Search for Bad Bosses Begins


The NSW Labor Council has launched a search for Australia's Worst Employer, with the creation of the prestigious 'Tony' award.

Inspired by Workplace Relations Minister Toby Abbott's comments that a bad boss is better than no boss at all, the Council is inviting unions to put the theory to the test.
 

Examples of bad bosses will be published in Workers Online over the coming months, with a short-list of worst employment practices compiled at the end of the year.

The Tony will be announced at the final Labor Council meeting of the year.

Abbott last week told the Workforce conference: "A bad boss is a little like a bad father or a bad husband - not withstanding all of his faults you find he tends to do more harm than good... He might be a bad boss but at least he's employing someone while he is in fact a boss."

Labor Council secretary John Robertson says the Minister's comments were outrageous on two counts - an offence to workers and to people who had been forced to endure domestic violence.

"While the Minister has back-peddled on his statements he is yet to apologise," Robertson says. "Indeed, he should go further and resign as he is clearly unfit to run industrial relations in this country."

Robertson says unions are confronted daily with examples of practices by bosses that should not be tolerated and the contest was an opportunity to chronicle some of the most excessive examples.

The first nominee comes from the Australian Services Union, whose members at Morrisey Malcolm Direct Marketing have endured a reign of terror by Stephen Crockford.

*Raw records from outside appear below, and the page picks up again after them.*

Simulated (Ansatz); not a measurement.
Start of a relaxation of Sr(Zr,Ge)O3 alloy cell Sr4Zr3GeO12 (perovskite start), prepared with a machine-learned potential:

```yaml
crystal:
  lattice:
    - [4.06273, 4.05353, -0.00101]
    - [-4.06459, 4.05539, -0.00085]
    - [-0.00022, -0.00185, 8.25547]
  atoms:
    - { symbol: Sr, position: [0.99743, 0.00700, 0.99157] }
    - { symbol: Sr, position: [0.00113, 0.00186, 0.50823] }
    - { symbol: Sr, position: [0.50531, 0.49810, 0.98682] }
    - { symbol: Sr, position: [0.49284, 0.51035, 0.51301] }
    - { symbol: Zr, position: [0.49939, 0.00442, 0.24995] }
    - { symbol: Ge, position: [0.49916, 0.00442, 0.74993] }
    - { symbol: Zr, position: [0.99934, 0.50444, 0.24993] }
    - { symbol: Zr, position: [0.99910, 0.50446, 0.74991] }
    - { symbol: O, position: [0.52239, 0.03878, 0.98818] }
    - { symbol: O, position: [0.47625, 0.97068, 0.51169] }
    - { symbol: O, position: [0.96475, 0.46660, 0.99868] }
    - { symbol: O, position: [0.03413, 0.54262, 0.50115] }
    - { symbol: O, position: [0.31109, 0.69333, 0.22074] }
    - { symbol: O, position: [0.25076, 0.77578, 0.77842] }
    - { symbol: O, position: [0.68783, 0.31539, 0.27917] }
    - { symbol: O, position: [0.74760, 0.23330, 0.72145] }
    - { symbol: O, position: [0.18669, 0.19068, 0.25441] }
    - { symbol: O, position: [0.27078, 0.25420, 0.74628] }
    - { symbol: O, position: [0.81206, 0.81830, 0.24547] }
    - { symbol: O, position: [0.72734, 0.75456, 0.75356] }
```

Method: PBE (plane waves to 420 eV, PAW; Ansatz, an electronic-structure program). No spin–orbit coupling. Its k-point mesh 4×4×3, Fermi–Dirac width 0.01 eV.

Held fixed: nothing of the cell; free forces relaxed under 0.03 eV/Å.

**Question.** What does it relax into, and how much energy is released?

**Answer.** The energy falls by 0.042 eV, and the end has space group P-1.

The call centre is set up like a classroom, with a desk out the front where supervisors monitor staff - they site on dining room chairs and use domestic telephones to carry out their work.

Shifts are routinely cancelled once staff arrive at work and police are called if staff complain. Among his other Bad Boss credentials are a flat $10 pay rate, well below the award and no sick leave, annual leave loading or long service leave.